Covered bonds, a hybrid between asset-backed securities/mortgage backed securities and normal secured corporate bonds, are an instrument of refinancing, primarily used by mortgage lenders. Unlike secured corporate bonds which provide recourse against the issuer, covered bonds provide a bankruptcy-protected recourse against the assets of the issuer (Collateral Pool) too. Unlike mortgage backed securities which merely provide recourse against the Collateral Pool, covered bonds provide an additional recourse against the issuer too.

Covered bonds have existed in Europe for over 200 years. Until recent years, covered bonds have essentially been a Continental European instrument, known by variety of names such as pfandbriefe in Germany, realkreditobligationer in Denmark, obligations fonciers in France, pantbrev in Spain, etc. However, the sub-prime crisis and the associated aversion for mortgage backed securities gave a new wave of popularity to covered bonds, spreading it to many new destinations such as USA, Australia, New Zealand, Canada, Korea, and Malaysia and so on.

The basic structure of covered bonds evolved over time has two variants – legislative covered bonds, and structured covered bonds. Legislative covered bonds are those that are backed by a specific legislation that provides the bankruptcy protection – this includes most Continental European countries. The other structure is structured covered bonds, where familiar securitization devices involving a true sale to a special purpose vehicle are used, to use the features of common law to provide the bankruptcy protection. UK has had several transactions using the structured covered bonds route.

Unlike securitization, funding by way of covered bonds stays on the balance sheet of the issuer.

Unlike securitization, where ratings are based on credit enhancements alone and often reach AAA levels, the ratings for covered bonds are based on notching-up the rating of the issuer – that is, several notches above the issuer’s own rating, based on the resilience of the structure, inherent asset liability mismatch risk and liquidity risk, and other features.

Notably, covered bonds do not transfer prepayment risk to investors. Covered bonds repay cash to investors on pre-fixed dates, not entirely dependent on the cashflow structure of the Collateral Pool.
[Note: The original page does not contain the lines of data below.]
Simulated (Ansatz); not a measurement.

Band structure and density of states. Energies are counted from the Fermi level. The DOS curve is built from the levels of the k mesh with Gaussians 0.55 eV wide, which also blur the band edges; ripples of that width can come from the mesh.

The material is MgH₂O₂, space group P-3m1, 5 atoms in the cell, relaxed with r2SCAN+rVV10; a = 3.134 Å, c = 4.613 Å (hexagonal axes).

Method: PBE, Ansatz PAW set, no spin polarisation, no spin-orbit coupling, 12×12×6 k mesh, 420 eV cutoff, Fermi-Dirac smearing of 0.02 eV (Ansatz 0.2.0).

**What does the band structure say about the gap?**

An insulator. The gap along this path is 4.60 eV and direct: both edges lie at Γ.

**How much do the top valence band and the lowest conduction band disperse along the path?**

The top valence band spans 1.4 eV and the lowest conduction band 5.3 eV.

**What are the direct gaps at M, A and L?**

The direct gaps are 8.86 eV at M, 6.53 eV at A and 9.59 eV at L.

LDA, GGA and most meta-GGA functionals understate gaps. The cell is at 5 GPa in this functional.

Popularity of covered bonds:

The spurt in popularity of covered bonds is evident from the fact that in 2010 and 2011, several significant economies of the world are creating/amending their laws to create legislative platform for covered bonds. This includes USA, New Zealand and Australia. UK FSA also recently moved a proposal to modify the framework for covered bonds.

The outstanding covered bonds volume was estimated at about Euro 2.4 trillion by the European Covered Bonds Council. The issuance in 2010 was significantly higher than that in 2009 by nearly 40%.

Some of the key benefits of covered bonds, compared to mortgage backed securities, are: 

  • It is an additional, alternative form of funding. It is important to create secondary mortgage markets that link mortgage creation with capital markets, so as to smoothen cost effective supply of capital to housing and infrastructure. Covered bonds, by providing dual recourse and structured finance features, provide higher ratings than the rating of the issuer, and thus ensure cheaper funding.
  • Covered bonds are more investor friendly, as they do not have the prepayment risk and indefinite repayment terms as in case of mortgage backed securities.
  • One of the primary reasons why mortgage backed securities came under critique after the subprime crisis is the lack of the so-called skin-in-the-game, that is, originator risk in the transaction. Covered bonds, being full recourse obligations, ensure originator risk.
  • The cashflow models for covered bonds are relatively easier to understand. Hence, covered bonds have lesser structural complexity.
  • Mortgage backed securities have lost their sheen due to new accounting norms which make off-balance sheet accounting practically difficult for most transactions. In this regime, covered bonds make eminent sense.